Exclusive by Bernie McGuire.
In any marriage break-up, there are always two sides to the story.
It is no different in golf as we are now seeing with the strained relations between the DP World Tour and the Asian Tour. The two tours have been very close golf tournament staging companions since the inaugural co-sanctioned European and Asian tour event in 1999 at the Maybank Malaysian Open.
However, this 23-year partnership is, in the view of Asian Tour Commissioner Cho Minn Thant, ‘icy’, and strong suggestions from the Singapore-based Tour say their Wentworth-based DP World Tour cousins are pretty much to blame.
The catalyst for the iciness seems to be the Asian Tour’s announcement last September of the news of this week’s Saudi International hosting. The Saudi event had been under the European Tour banner for three years from 2019 to 2021, but for this fourth hosting at the Royal Greens Club course, event organisers Saudi Golf handed the staging rights for the now $5m event to the Asian Tour.
We’ve learned that for European Tour members wishing to enter this week, it was far from easy if you were not born in Asia in obtaining a formal release. There was no such release, we understand, for the likes of Thai-born Jazz Janewattananond.
Of course, the PGA Tour was also far from impressed but, at least, it was indicated their players could play in Saudi Arabia if they agreed to compete in ‘additional’ Tour events.
Then we had the formal announcement here at the Royal Greens club on Tuesday that the Asian Tour from next month would be playing host to a 10-event International Series.
What seems to have irked the DP World Tour is that the second event of the International Series will be held on London’s doorstep at the Centurion Club. Former European Seniors Tour chief Andy Stubbs is believed to be an advisor to the Centurion Club. Stubbs was here in Saudi Arabia for the announcement and also played the pro-am in the company of Henrik Stenson.
In meeting the Asian Tour Commissioner, he provided Irish Golfer Magazine with his Tour’s side of the breakdown in relations.
“The Asian Tour is still open to co-sanctioned events until even on last Monday when I spoke to European Tour CEO Keith Pelley in saying we would be officially announcing the intention to stage an Asian Tour event in London, and we are still keeping the door open for co-sanctioning,” said Minn.

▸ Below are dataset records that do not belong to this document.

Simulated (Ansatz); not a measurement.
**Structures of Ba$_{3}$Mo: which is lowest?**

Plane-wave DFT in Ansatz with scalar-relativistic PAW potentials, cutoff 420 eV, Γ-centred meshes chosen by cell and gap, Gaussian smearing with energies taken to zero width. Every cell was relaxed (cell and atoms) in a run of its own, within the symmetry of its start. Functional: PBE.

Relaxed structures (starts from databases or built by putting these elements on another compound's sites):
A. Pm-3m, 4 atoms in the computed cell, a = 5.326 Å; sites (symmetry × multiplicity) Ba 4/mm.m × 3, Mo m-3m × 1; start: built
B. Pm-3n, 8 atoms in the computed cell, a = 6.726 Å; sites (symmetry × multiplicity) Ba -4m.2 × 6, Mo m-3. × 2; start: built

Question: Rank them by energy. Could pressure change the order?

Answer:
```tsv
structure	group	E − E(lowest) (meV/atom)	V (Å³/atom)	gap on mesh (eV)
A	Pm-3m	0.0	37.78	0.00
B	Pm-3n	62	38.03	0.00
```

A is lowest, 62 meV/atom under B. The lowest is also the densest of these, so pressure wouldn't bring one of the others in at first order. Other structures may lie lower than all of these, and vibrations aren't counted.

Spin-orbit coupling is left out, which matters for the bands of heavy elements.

“We were not given that same courtesy when they (DP World Tour) announced the Hero Indian Open or announced plans to stage a tournament in Thailand, as well as China and without Asian Tour involvement.
“We like to remain diplomatic and say to them our schedule is back out and the co-sanctioning ball is in your court.
“When it all boils down, what the Asian Tour is intending now with our International Series, is nothing dissimilar to what the DP World Tour have done for so long in coming to Asia.
“For a long time, the European Tour were friendly competitors to the PGA Tour and they’ve to set-up competitive tournaments like the Rolex Series of elite events, and now in being renamed the DP World Tour, and in looking for competitive partners, they found one in DP World.
“Also, like the DP World Tour we at the Asian Tour work for our players, and now that we are also investing in the Tour with this announcement with LIV Golf they’re not happy that we should be wanting to now invest in our own tour.
“So, it’s very disappointing the reaction we have been receiving to our exciting announcement earlier this week.”
And Minn added it was also a big disappointment when earlier this year the DP World Tour announced the staging of this week’s inaugural Ras Al Khaimah Championship, of course, taking place this week in the UAE.
“That news of a tournament in RAK came right out of the blue and with the European Tour very well knowing this week was the date for the Saudi International,” Minn said.
“That was probably the most disappointing decision of all.”